Optimism and pessimism

Remember that time you avoided hitting a pedestrian who darted in front of your car? Remember that other time you ran a pedestrian over? Now assume determinism and the relevant physics. It follows that both incidents turned out as well for you and the pedestrian as they could have ‒ and also as badly as they could have. That’s because each incident turned out the only way it could have for you and the pedestrian. (I ignore the literally negligible chance that either incident turns out differently for the people involved.)

According to determinism and the relevant physics, events always turn out as well as they could for those involved. This consequence seems to support optimism. Yet events also always turn out as badly as they could for those involved, which seems to support pessimism. How, you might ask, can any correct worldview support both optimism and its contrary?
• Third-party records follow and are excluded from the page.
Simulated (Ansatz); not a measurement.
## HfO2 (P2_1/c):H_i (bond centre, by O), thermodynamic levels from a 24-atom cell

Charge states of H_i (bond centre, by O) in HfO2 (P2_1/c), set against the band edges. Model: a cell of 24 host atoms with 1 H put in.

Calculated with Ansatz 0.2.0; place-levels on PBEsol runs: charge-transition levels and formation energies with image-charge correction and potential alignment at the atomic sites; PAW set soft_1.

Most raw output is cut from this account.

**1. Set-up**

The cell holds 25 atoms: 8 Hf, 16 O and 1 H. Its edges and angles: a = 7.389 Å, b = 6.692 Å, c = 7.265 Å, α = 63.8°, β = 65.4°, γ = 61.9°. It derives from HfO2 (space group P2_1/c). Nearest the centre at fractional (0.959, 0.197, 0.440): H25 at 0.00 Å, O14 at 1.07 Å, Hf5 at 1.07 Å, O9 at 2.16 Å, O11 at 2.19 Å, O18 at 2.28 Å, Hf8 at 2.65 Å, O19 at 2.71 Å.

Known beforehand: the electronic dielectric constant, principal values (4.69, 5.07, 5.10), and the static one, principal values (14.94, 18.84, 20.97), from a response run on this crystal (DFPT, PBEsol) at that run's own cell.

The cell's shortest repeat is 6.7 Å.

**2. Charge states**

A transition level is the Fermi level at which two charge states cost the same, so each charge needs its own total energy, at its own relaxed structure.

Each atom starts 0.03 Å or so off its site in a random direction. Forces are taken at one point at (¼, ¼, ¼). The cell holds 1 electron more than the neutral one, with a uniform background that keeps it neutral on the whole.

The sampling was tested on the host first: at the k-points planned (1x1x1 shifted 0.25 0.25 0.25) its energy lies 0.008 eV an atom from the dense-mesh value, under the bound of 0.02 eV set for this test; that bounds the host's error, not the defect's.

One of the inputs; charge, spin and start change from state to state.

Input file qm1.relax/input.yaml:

The answer requires distinguishing (a) “Events always turn out as well as they could for those involved” from (b) “Events usually turn out well for those involved.” Clearly the determinist’s (a) doesn’t imply the optimist’s (b). Likewise, the fact that events always turn out as badly as they could for those involved doesn’t imply that they usually turn out badly for those involved. So determinism, by itself, supports neither optimism nor pessimism.

If a restaurant is awful enough, then the best meal you can get there won’t usually be good. If a restaurant is great enough, then the worst meal you can get there won’t usually be bad. The optimist says that our existence is more like the great restaurant than the awful one; the pessimist says the reverse. Which, if either, of them is right is a large issue that I’ll touch on in future posts.